Currently of interest is: How often has which SKU been bought in which month?
Here a small example:
import datetime
import pandas as pd
import numpy as np
d = {'sku': ['RT-17']}
df_skus = pd.DataFrame(data=d)
print(df_skus)
d = {'date': ['2017/02/17', '2017/03/17', '2017/04/17', '2017/04/18', '2017/05/02'], 'item_sku': ['HT25', 'RT-17', 'HH30', 'RT-17', 'RT-19']}
df_orders = pd.DataFrame(data=d)
print(df_orders)
for i in df_orders.index:
print("\n toll")
df_orders.loc[i,'date']=pd.to_datetime(df_orders.loc[i, 'date'])
df_orders = df_orders[df_orders["item_sku"].isin(df_skus["sku"])]
monthly_sales = df_orders.groupby(["item_sku", pd.Grouper(key="date",freq="M")]).size()
monthly_sales = monthly_sales.unstack(0)
print(monthly_sales)
That works fine, but if I use my real order data (from CSV) I get after some minutes:
TypeError: Only valid with DatetimeIndex, TimedeltaIndex or PeriodIndex, but got an instance of 'Int64Index'
That problem comes from the line:
monthly_sales = df_orders.groupby(["item_sku", pd.Grouper(key="date",freq="M")]).size()
Is it possible to skip over the error?
I tried a try except block:
try:
monthly_sales = df_orders.groupby(["item_sku", pd.Grouper(key="date",freq="M")]).size()
monthly_sales = monthly_sales.unstack(0)
except:
print "\n Here seems to be one issue"
Then I get for the print(monthly_sales)
Empty DataFrame
Columns: [txn_id, date, item_sku, quantity]
Index: []
So something in my data empties or brakes the grouping it seems like?

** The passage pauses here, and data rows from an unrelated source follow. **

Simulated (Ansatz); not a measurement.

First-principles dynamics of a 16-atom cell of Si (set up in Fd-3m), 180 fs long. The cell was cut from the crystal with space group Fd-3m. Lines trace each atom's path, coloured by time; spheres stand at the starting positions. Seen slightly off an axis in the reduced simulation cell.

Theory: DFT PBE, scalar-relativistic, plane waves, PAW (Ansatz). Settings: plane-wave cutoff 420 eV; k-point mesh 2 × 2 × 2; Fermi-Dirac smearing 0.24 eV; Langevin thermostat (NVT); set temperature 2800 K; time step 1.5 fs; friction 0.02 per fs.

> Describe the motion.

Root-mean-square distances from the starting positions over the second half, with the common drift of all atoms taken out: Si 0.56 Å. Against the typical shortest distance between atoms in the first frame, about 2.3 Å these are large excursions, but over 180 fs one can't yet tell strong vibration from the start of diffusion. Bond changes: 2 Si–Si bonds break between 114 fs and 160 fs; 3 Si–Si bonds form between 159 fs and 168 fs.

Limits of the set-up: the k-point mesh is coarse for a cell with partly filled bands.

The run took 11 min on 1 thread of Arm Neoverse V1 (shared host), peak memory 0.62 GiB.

How can I 'clean' my data?
Or I'd be even fine with loosing the data of a sale here and there if I can just 'skip' over the error, is this possible?
When reading your CSV, use the parse_dates argument -
df_order = pd.read_csv('file.csv', parse_dates=['date'])
Which automatically converts date to datetime. If that doesn't work, then you'll need to load it in as a string, and then use the errors='coerce' argument with pd.to_datetime -
df_order['date'] = pd.to_datetime(df_order['date'], errors='coerce')
Note that you can pass series objects (amongst other things) to pd.to_datetime`.
Next, filter and group as you've been doing, and it should work.
df_orders[df_orders["item_sku"].isin(df_skus["sku"])]\
.groupby(['item_sku', pd.Grouper(key='date', freq='M')]).size()
item_sku date
RT-17 2017-03-31 1
2017-04-30 1